Last updated at: (Beijing Time) Saturday, May 03, 2003

Iraq War Provides Opportunity for US to Reshape Mideast

The United States has always taken the Middle East as a region of vital strategic interests as it has to secure the safe supply of oil and look after its ally Israel.


The United States has always taken the Middle East as a region of vital strategic interests as it has to secure the safe supply of oil and look after its ally Israel.

Following the Sept. 11 terrorist attack, the region has become a crucial battle ground in the US-led war against terror where Washington believes it has to take decisive measures to deal with rising Islamic fundamentalism and terrorism.

Meanwhile, the Middle East, which boasts a bulky portion of the world's crude oil reserves, gains further prominence in the US national security strategy as Washington seeks to build a unipolar world order in a post-cold war era.

For US neo-conservatists, who believe that power is the only currency of foreign policy, the Iraq war has created double effects -- the removal of a hostile regime led by President Saddam Hussein and the so-called "demonstration effect" of a military success.

While major combat operations ended in Iraq, as President George W. Bush announced on Thursday, the United States is seizing the momentum to revamp its Middle East policies in the interests of its geopolitical and global strategic needs, analysts say.


As a regional power, Iraq is located in the geographic center of the Middle East and boasts the world's second largest crude oil reserves. If Washington controls Iraq, it will produce a radiating effect throughout the region.

Analysts here believe that a postwar Iraq could follow Israel and Turkey to become the United States' third strategic ally in the Middle East. Privately, Pentagon officials have confessed to US media that Iraq is the most ideal place for permanent US military bases in the region.

Therefore, rebuilding Iraq and turning it into a new strategic US ally will be a major pursuit of US Middle East policy in the aftermath of the Iraq war.

For the moment, the Bush administration is moving quickly to install an interim Iraq authority and resume oil production while denying the United Nations any essential role in the postwar rebuilding of Iraq and in the hunt for Baghdad's alleged weapons of mass destruction, which the United States used as a pretext to wage war.

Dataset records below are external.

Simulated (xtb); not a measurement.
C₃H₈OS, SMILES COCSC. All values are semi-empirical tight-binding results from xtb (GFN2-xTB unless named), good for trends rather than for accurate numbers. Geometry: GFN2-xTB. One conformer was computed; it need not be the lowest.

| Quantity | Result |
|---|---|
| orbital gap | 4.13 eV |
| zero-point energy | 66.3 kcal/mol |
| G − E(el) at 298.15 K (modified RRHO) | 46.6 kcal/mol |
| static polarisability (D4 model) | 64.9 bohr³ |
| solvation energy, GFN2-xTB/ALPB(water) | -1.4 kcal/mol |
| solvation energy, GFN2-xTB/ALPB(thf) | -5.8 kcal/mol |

The Sept. 11, 2001 terrorist attack in New York and Washington had triggered criticism on Washington's biased Middle East policy in favor of Israel. Critics urged the Bush administration to assume a more active role in helping solve the Israeli-Palestinian conflict which has fueled widespread anti-American sentiment in the Arab world.

The hardliners in Washington, however, blame the Palestinians and President Saddam's government for the stalemate in the Middle East peace process, pressing for a change in Palestinian leadership and a regime change in Baghdad.

Analysts here believe that the removal of President Saddam from power and the confirmation of Palestinian new Prime Minister Mahoud Abbas have deprived the administration of any excuse for further delay and even provides "an unprecedented opportunity" for Washington's engagement in reviving the Middle East peace process.

Without the usual fanfare, President Bush on Wednesday unveiled the much-awaited, long-delayed Middle East roadmap peace plan, urging Israelis and the Palestinians to return to a "path of peace" and dispatching US Secretary of State Colin Powell to the region.

However, the Israeli government led by Prime Minister Ariel Sharon has not only managed to delay the release of the "roadmap" but also repeatedly demanded its revision.

Echoing Israel's demand, hundreds of US lawmakers recently sent a signed appeal to President Bush, urging him not to press Israel to make concessions until a complete halt of Palestinian violence.

Analysts here strongly believe that President Bush, who claims himself to be a Sharon admirer and never hesitates to appease US conservatives, will have to overcome opposition from hardliners in Israel and his own electorate so as reach the end of the "roadmap."

The roadmap, developed by the United States, Russia, the European Union and the United Nations, lays out steps leading to the creation of a Palestinian state by 2005.


The Iraq war avails the United States of an opportunity to reshape the geopolitical alignment in the Middle East in favor of its own strategic interests, analysts say.

Firstly, the Bush administration will seize the momentum of the Iraq war to promote "democracy" in the region, which US neo-conservatives have touted as the only way for the United States to root up terrorism.

President Bush endorsed the strategy in February in a speech at the conservative think tank American Enterprise Institute, and used it to justify his push for a war with Iraq, saying that a democratic Iraq will serve as an example like Israel and Turkey in the Arab world.

Secondly, removing threats from a hostile Iraq, the United States will begin to adjust its relationships with some Arab countries according to the new geopolitical reality in the region.

During a trip to the Middle East earlier this week, for example, US Defense Secretary Donald Rumsfeld announced that the United States is withdrawing all its troops from Saudi Arabia and will relocate its command center in the Gulf from Saudi Arabia to Qatar.

Analysts believe that the downfall of Saddam's regime has decreased the strategic importance of both Saudi Arabia and Egypt to the United States. Meanwhile, Qatar and Kuwait's support for the Iraq war may serve as a plus to their relationships with Washington.

Thirdly, Syria and Iran, widely believed to be candidates for the next targets of US preemptive strike, may replace Iraq to become the major US concerns in the region.

Wary of the so-called "Syria-Iraq-Iran axis," US Deputy Defense Secretary Paul Wolfowitz has hailed the end of Ba'ath Party rule in Iraq as an "enormously important event."

In a recent interview with The Washington Times, a mouthpiece of US conservatives, Wolfowitz accused Syria and Iran of being "state sponsors of terrorism" and specifically mentioned them as places where political reform is needed.

But analysts believe that Washington has its hands full in Iraq and the possibility to launch attacks on Syria or Iran is very slim, at least in the near term. Rather, as US officials said, it would prefer to scare them into changing behavior.